We Need Time to Talk and Time to Listen

Time to talk

We are social beings and one of the things that we miss when we create these things in our lives is good quality contact with others. Most contact with other human beings has been found to be good for us, however we also need emotionally intimate contact. We need time to talk and time to listen.

A culture and society are formed by lots of individuals doing similar things. Often this happens through very little conscious thought and planning but more a steady build of social patterns that we all conform to. We have created a culture of busyness and high stimulation. This is not a healthy environment in which human beings thrive because we miss out on some fundamental nourishment that is necessary for quality of life.

Human beings have great intelligence and I would suggest great stupidity as well. We fool ourselves in to thinking that material gain will bring us happiness, we fill our bodies with chemicals, we work too hard, we create stress for ourselves and we addict ourselves to sugar, caffeine, alcohol, porn, drugs, mobile devices, shopping and other things.

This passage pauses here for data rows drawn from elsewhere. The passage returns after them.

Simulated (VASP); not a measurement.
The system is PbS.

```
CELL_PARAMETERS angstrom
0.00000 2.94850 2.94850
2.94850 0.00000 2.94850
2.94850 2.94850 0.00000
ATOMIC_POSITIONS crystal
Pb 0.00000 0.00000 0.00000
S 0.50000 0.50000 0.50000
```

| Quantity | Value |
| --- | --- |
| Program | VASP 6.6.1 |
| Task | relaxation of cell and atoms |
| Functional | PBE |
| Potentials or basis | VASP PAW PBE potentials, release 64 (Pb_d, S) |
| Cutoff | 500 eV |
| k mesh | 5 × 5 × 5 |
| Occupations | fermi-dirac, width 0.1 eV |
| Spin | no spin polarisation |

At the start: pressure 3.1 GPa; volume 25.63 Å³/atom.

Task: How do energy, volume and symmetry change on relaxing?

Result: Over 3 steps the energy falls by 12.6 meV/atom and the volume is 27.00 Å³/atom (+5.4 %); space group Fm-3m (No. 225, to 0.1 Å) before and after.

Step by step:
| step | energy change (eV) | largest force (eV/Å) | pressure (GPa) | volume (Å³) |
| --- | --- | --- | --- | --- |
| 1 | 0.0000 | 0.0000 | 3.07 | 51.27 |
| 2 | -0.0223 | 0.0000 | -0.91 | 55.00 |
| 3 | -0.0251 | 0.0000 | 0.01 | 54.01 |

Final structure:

As a psychotherapist I spend a lot of time listening to people. I also teach counselling and psychotherapy and spend time training people to listen and really hear what others say. This attuned empathic listening is why counselling works. It is in that space that new connections are made in the brain and clients gain insight, awareness and perspective as well as healthy nourishment for our entire system.

However, we can also do some of this for each other. How often do you make time to really listen to another human being, to understand and to empathise with what is going on for them? How often do you really allow yourself to be honest with others about your life and your struggles? As we make ourselves more and more busy we tend to have less and less emotional intimacy with others.

Truly listening and hearing another takes skill and practice. We have many people who come on our counselling skills course who don’t necessarily want to be counsellors but recognise the benefit of having these skills in all their relationships. I was working as a sales manager and trainer in financial services when I signed up realising that these skills would enhance my work.

Ideally when we are listening to others we put our own Frame of Reference (a concept from Transactional Analysis) to one side to be able to really hear them. This can be difficult as we tend not to see things (or hear things) as they are but as we think they are. I have recently been listening to a debate and noticing how much I agree with the people I like and disagree with those I don’t. This is not necessarily about the points that they are making but about my attitude and my willingness to hear what they have to say.

We need to slow down and allow time and space for ourselves and others.

When listening to others we need to at least be aware of our own agenda and Frame of Reference and to put that aside as much as possible. We need to attune to others and empathise with what its like to be them and see things from their perspective. Basic counselling skills like reflection, summary and paraphrasing can be useful to check our understanding and to let the person know we are hearing them. When we use these basic skills in an attuned relationship something magic happens. The person you are listening too starts to hear themselves! I know that might sound strange but often we think things and say things and don’t fully account them. In a relationship where we are being truly heard we can then account and hear and understand ourselves better.

There is no greater gift that you can give another human being than your full attention and time to talk. It not only enhances their lives but ours as well. 

“Time to Talk Day” is a chance for all of us to be more open about mental health – to talk, to listen, to change lives. Wherever you are – at home, at work or up the top of a mountain! – have your conversation about mental health today.